How to Build a Ball Python Egg Incubator




About: I am happily married with one son, two dogs, a ball python, Russian tortoise, and many fish. I like to fossil hunt, all things Jeep, Walt Disney World, camp, hunt & fish, and garden. Anything new appeals...

This is an incubator I built to hatch out Ball Python eggs. It worked very well for me. It was about $150.00 in materials but if you had a cooler laying around, it would be cheaper.

I believe it would work well for other reptile eggs but you will need to read up on the requirements.

This incubator goes together quite quickly and will be able to hold three 10.5 x 7.5 x 4 inch "shoe boxes" per level. You can have two levels in a cooler of this size. It takes about 30 minutes total to assemble once you have all the supplies on hand. It also took about 15 minutes after it was complete to come up to temp and hold it. When you add the Egg boxes with media inside, it will take several hours to rise the media to the proper temperature so allow, at least 24 hours for all to come together prior to needing it!

I am not an electrician and I post this information for reference purposes only. This is simply what works for me. If you have any suggestions for improvements, please feel free to share.

Step 1: Materials

70 Qt Coleman (or similar brand) Xtreme Cooler

Flex Watt Heat Tape 11" Wide Tape (110V) (20 Watts per foot)

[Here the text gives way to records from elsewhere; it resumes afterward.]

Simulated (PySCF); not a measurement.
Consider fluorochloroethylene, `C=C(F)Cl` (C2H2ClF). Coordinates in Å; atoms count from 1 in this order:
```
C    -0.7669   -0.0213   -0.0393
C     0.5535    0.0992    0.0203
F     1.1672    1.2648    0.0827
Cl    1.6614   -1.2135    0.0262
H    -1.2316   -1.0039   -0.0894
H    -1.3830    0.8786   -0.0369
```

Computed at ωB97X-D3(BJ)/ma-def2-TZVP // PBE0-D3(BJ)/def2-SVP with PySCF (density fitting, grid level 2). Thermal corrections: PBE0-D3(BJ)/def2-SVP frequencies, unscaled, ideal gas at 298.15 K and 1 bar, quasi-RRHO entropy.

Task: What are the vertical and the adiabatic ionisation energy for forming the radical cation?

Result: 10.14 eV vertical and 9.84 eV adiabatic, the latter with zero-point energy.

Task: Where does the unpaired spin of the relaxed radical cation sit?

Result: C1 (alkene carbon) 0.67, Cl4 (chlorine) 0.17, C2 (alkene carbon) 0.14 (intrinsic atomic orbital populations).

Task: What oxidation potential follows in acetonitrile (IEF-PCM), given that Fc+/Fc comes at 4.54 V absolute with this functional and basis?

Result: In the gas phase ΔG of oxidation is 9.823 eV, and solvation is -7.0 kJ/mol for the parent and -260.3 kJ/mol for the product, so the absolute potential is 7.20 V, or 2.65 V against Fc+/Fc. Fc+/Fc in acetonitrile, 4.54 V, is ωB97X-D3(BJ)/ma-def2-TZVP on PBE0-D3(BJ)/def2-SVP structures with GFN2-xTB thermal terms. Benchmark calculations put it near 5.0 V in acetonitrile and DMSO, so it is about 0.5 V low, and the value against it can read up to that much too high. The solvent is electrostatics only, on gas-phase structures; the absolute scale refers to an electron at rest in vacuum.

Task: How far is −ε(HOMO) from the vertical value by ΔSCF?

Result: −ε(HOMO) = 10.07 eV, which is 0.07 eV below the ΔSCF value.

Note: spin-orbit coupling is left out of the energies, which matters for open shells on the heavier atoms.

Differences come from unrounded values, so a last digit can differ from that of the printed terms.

Flex Watt Cord With Attached Copper Clip Set

2" Wide Professional Foil Tape (UL Listed)

BAH-1000 Thermostat (1000 Watt Triple Plug-In)

Themometer with Probe

2 Racks (I used raised cookie racks for the bottom rack and a piece of closet rack for the top)

6 Plastic Egg Boxes (Tupperware is great!) around 10 x 8 x 4

Hatch Rite (egg container media)

Various self-tapping screws

Step 2: Assembly

The first step is to thread the power cord for the Flex Watt Cord in through the drain in the cooler. Do not attach the cord to the Flex Watt Tape prior to this step or you will not be able to get the plug through the small drain opening. Once the cord is through the drain so that the plug end is outside the cooler and the bare end is inside the cooler, connect the cord to the Flex Watt Tape as directed by the manufacturer. I then use Aluminum Tape to secure the Flex Watt Tape to the bottom of the Cooler. This is the only "Dangerous" step and you should understand how to safely wire the Flex Watt Tape prior to starting this project. Again, please FOLLOW THE MANUFACTURERS DIRECTIONS to complete the connection. Bear in mind that you are dealing with 110 volts when you plug this in. Do not leave any exposed metal showing either on the Flex Watt Tape or the cord or you will get a SHOCK!

Step 3: Installing the Racking

Next you will need to add the lower wire rack to the bottom of the Cooler just above the heat tape. I like to use the Cooling Racks for Cookies on this level as they have their own raised stands raising them up off the heat source. NEVER PUT EGGS DIRECTLY ON THE HEAT SOURCE. Try to leave about 1 inch clearance between the heat tape and the racking. Measure the inside dimentions of your cooler cl as the walls taper in and trim the rack (if required). I use small tie wraps to ensure the legs on the cookie sheets do not fold shut. Once you have secured the legs, place this rack into the bottom of the Cooler. It will now look like the first picture.

After you have completed mounting the lower rack, you are ready to install the upper rack. I use the white closet wire racks that you can buy at any Home Depot and Lowes for the upper rack. I measure and cut it to fit exactly into the internal shelf that is already built into the Cooler walls. If you did everything else up to this point as I have, it will fit perfectly. If you have modified anything up to this point you can use screws to mount the racking being sure to leave a minimum of 5.5 inches between the lower and upper racks (must make sure you can fit you egg boxes!) The second picture shows the setup with both racks installed.

Step 4: Temperature Control

You're almost done! Now you need your Thermostat. Attach the Thermostat to the front of the Cooler with screws or hooks and plug the Flex Watt Cord into the Thermostat unit. Drill a hole just large enough for the probe to fit through in the lid of the Cooler and feed the probe inside and let it extend down from the top a few inches. Set the desired temperature (88 - 90 degrees for Ball Pythons) on the dial and then plug it into the wall.

Step 5: Testing Your Incubator

NOTE - please setup your cooler well in advance of egg laying to be sure everything is in working order when you need it. It can take some time for you to fine tune the temperature to where you need it and you do not want to have eggs waiting around for you to finish.

I like to put the media (not opening the bags yet) and my containers into the cooler as it would be when you have eggs. If I am expecting a full cooler with all six containers full, then that's how I set it up. If I only have three clutches expected then I only setup three. This way you can have the temperature ready to go for the volume that will be inside. I like to use Hatch Rite as it is pre-mixed and ready to go out of the bag. Set the cooler up as planned and then sit back and watch the Thermometer. You will need to set your Thermostat to the desired temperature to hatch your particular clutch. For Ball Pythons, I use 88 - 90 degrees.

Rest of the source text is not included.